STORIES and pictures from Whadjuk Noongar tradional owners have been collated into a book for Alkimos residents.
The Alkimos, land by the ocean book features paintings by indigenous artists Jade Dolman, Troy Bennell and Theresa Walley.
It also retells stories such as the flirting love winds – yorga mar and maaman – that meet at Alkimos, why there are no crocodiles in the area and kwilena dreaming.
The book, given to people buying in the Alkimos Beach estate, was launched at a Storytelling under the Stars event this month.
Bennell, whose paintings Marne Grook Aboriginal Football and Bush Tucker feature in the book, told stories at the event and gave a didgeridoo performance.
Danny Ford gave the Welcome to Country at the May 1 event, which also included a children’s dance workshop, face-painting by Dolman and bush tucker tastings.
Lendlease general manager of the communities business in WA Anthony Rowbottam said while the development was new, the land’s oral history captured an ancient heritage that would enrich the community’s sense of place.

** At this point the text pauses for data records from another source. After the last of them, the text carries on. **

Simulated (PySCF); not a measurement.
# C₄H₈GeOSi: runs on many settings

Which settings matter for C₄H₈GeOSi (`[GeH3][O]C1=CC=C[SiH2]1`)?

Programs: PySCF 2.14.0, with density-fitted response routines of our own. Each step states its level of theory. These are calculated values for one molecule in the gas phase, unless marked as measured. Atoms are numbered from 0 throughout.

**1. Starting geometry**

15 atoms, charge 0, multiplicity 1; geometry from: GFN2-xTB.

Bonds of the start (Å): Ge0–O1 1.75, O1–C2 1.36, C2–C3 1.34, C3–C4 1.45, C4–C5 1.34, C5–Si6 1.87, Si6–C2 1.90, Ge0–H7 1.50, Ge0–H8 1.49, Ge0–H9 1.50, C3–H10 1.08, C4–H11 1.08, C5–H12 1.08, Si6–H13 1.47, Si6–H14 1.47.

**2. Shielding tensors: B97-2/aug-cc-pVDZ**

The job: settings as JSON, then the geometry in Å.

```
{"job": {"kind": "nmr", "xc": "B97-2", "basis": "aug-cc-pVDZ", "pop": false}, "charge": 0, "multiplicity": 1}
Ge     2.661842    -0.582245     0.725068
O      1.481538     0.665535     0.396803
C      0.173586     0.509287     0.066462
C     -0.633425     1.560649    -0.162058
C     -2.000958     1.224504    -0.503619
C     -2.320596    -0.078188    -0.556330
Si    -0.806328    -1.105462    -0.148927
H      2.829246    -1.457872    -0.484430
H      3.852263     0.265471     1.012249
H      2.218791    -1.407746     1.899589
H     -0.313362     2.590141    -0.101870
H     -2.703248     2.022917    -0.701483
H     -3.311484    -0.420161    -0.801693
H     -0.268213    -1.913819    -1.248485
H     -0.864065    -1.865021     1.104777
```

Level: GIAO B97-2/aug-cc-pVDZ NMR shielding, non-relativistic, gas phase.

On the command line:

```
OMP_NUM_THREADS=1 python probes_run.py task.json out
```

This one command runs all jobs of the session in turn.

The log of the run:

“It is our hope that publishing these stories will help new residents in their common journey of re-location and connection, and other readers to grow in their appreciation of indigenous culture,” he said.
LandCorp metropolitan and industrial general manager John Hackett said the event officially recognised the state agency’s “commitment to ‘closing the gap’ between indigenous and non-indigenous people”.
“The book represents another step in acknowledging and celebrating the proud heritage of Australia’s first peoples, which is the foundation of reconciliation,” he said.
The event took place at Graceful Park, which was designed in collaboration with the Whadjuk Noongar traditional owners to tell the tale of the female serpent that protects the fresh water supplies around the Alkimos area, and the Noongar way of life.
The park also cleanses stormwater run-off from nearby roads and hard surfaces and provides native food plants and habitat for local fauna including the endangered Carnaby’s black cockatoo.
Marne Grook Aboriginal Football by Troy Bennell
ABORIGINAL people have played football since the beginning times.
This game, now known as Marne Grook, used a football made of possum skin sewn together in a special shape, like the shape of an AFL football.
It was generally stuffed with emu feathers.
Sometimes as many as 50 people played the game at any one time.
They did not play in teams and everybody had to try and score goals.
It was really challenging to try and score a goal when you had 50 opponents.
Marne Grook is still very popular today with Noongar children and they get lots of experience kicking a footy and running around chasing their friends.
Noongar country is the home of most of the Aboriginal players playing at the AFL national level.
(Source: Alkimos, land by the ocean )
Bush Tucker by Troy Bennell
Noongar people moved around their traditional lands and collected food as they went along.
They were very healthy, walking many kilometres every (day).
There was no sugar, no gluten or wheat and no dairy. You can’t milk a kangaroo!
Noongar people enjoyed a healthy diet of fresh fruit like the quandong, bush honey from the native bees, fresh fish, emu eggs and meat from kangaroo and emu.
A special treat was, and still is, the balga bush or grass tree. The long green fronds can be pulled out and the juicy, pale ends – when chewed – are a lot like coconut flavoured chewing gum.
The bark is used for making fire (kaal) and provides a home to the very juicy and tasty bardi (witchetty) grub, which can be eaten raw and wriggling or lightly barbecued.
There is lots of bush tucker at Alkimos to explore and learn about.